Legendary broadcaster Frank Beckmann passed away last night. He was a talented man who had many titles in broadcasting, but as a kid in the 90s, he made an era of Detroit Tigers baseball much more entertaining.
Growing up in the suburbs of Detroit, there was one thing that my brothers and I did every Saturday in the fall and that was watching Michigan football on WXYZ-TV Channel 7. In my early youth, I tuned into the stations of the day, the Planet 96.3, 89X, WRIF for Drew and Mike in the morning on the way to school, then in the summers the entire WRIF morning block with Doug Podell, and the Detroit Tigers on WJR with Ernie Harwell early in my childhood whenever I had the chance.
My main two voices I heard was George Kell and Al Kaline on Local 4 TV because we did not get cable until I was in the 9th grade and by then, the vigors of high school began and Detroit Tigers baseball became more of something I would try to catch on the radio with Frank Beckmann on the call.
Frank Beckmann’s first radio calls on WJR were ones of the Detroit Tigers replacement players in spring training of 1995. While his partner Larry Sorensen was finishing up his duties at WDFN-AM, Beckmann shared the booth with following names that are synonymous with Tigers broadcasting history. George Kell, Jim Price and Ernie Harwell. He made sure in an article in March 1995 he thanked Harwell for his help in transiting to baseball.
Frank Beckmann entertained fans during a Detroit Tigers dry spell
After a few seasons in the booth, Beckmann and Harwell switched as Harwell went back into the radio booth in 1999 and Beckmann was doing games for UPN Channel 50. This schedule allowed him to spend more time with his family. As a fan, the late ’90s Tigers teams by the middle of the summer seemly seemed out of contention already, but Beckmann, with his energetic and booming voice, was always consistent, even if the Tigers rosters then were not.

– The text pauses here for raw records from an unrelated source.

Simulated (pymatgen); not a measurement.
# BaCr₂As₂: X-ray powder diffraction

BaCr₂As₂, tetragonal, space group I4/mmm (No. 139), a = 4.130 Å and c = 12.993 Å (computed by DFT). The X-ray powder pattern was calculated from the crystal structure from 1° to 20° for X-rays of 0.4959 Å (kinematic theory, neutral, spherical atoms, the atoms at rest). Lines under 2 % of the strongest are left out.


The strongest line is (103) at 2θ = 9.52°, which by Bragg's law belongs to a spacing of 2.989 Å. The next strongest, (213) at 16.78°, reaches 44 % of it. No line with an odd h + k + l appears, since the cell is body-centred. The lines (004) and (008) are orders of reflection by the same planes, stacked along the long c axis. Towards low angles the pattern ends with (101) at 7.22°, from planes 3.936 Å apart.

He called the last seasons of Lou Whitaker, Alan Trammell and Kirk Gibson. He saw the rise of players like Travis Fryman, Bobby Higginson and Tony Clark and Justin Thompson. We witness one of the most historical broadcasting booths of all time with Beckmann, Ray Lane, and George Kell in the booth at the final game of Tiger Stadium on September 27th, 1999.
His call of the Robert Fick grand slam, the last hit at Tiger Stadium, is one for the ages.
When the Saturday transition of watching Michigan football with my brothers on Saturdays went away, he was there, on the radio waves as we were outside raking leaves or hearing his voice on the way to Michigan football games. Everyone has their first memories of hearing his voice, but for a Tigers’ fan in the 90s, he holds a special place in my memories.
It is easy to remember the wins and losses of those Tigers teams from 1995 to 2002 because of the internet, thanks to Baseball-Reference, but having the individual memories of Beckmann’s calls on the radio and TV made it unique.
While everyone was becoming Atlanta Braves fans here locally because of their success and Taylor, Michigan native Steve Avery on those teams, I wore my Tigers’ gear with pride and passion. No matter the role Frank Beckmann had in the broadcasting booth, that’s how I will remember him, with pride in his craft and passion for his career.